Your Comprehensive LMS RFP Template
Vetting vendors is all the more easier with this template and step-by-step guide on how to use it.
There’s a world of difference between not doing an LMS RFP, doing an RFP, and doing an RFP well.
A good request for proposal (RFP) is the difference between fielding dozens of unsuitable LMS suppliers and finding the perfect match for your needs, thereby boosting employee engagement, streamlining your internal processes and increasing your revenue in the process.
We’ve seen hundreds of RFPs in our time, so we’re uniquely qualified to offer an optimized (and unbranded) LMS RFP Template. Download it, and then continue reading to learn how to seamlessly move through the request for proposal process.

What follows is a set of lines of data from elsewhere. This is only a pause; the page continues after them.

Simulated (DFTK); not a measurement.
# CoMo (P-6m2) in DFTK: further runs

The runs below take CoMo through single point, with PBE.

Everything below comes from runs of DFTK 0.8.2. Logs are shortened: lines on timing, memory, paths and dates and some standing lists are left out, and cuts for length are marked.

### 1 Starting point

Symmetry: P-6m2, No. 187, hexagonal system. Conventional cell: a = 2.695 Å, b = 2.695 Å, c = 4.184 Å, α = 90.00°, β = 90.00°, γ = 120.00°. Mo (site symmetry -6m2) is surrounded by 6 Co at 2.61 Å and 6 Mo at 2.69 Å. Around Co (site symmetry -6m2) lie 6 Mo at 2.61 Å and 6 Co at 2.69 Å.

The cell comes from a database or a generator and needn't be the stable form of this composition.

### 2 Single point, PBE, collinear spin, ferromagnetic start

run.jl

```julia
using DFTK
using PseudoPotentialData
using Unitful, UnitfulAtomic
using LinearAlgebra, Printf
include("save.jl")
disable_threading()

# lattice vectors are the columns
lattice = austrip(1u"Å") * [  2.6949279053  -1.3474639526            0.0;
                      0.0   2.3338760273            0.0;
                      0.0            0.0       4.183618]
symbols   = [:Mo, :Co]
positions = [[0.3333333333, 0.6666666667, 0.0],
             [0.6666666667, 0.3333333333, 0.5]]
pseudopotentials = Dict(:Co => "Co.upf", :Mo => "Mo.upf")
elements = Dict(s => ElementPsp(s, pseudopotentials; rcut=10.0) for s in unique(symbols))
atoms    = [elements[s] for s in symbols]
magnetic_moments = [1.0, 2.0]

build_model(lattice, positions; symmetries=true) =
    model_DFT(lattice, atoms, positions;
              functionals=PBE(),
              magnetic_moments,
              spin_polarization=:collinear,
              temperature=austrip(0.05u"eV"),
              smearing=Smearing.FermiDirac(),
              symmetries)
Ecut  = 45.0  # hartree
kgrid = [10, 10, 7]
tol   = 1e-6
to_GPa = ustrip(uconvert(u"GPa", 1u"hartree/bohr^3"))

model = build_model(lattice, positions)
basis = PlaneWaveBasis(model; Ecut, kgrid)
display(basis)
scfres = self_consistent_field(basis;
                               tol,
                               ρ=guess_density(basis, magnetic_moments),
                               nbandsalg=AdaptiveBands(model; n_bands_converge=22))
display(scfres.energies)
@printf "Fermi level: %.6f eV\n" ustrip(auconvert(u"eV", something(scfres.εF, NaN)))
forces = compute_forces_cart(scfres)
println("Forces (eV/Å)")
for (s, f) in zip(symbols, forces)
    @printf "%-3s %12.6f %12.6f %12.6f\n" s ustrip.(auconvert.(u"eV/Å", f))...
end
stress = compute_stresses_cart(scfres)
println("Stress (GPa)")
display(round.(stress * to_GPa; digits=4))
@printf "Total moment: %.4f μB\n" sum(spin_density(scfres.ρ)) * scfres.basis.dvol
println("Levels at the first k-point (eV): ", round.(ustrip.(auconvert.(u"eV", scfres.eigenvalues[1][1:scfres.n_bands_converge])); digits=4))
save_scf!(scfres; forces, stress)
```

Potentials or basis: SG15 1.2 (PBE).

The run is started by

The only LMS RFP template you’ll ever need
As an LMS supplier, there are certain things we need to know, some things we want to know, and many things that just aren’t relevant during the qualifying stage. As the penultimate step of your LMS buying process, it’s not the place for knowledge gaps or misunderstandings to crop up. A good RFP assumes the potential supplier knows nothing about you, asks a lot of questions about them, and benefits from the careful eye of one document editor.
We’ve seen good and bad RFPs, the crystal clear and the clear as mud, those that contradict themselves and the ones drowning in information overload—meaning we’re not just boasting when we say ours is the only LMS RFP Template you’re ever going to need. With the knowledge and experience of having completed (and won, if you’ll allow the humble brag) many RFPs, this template will invoke thoughtful and illuminating responses from potential suppliers.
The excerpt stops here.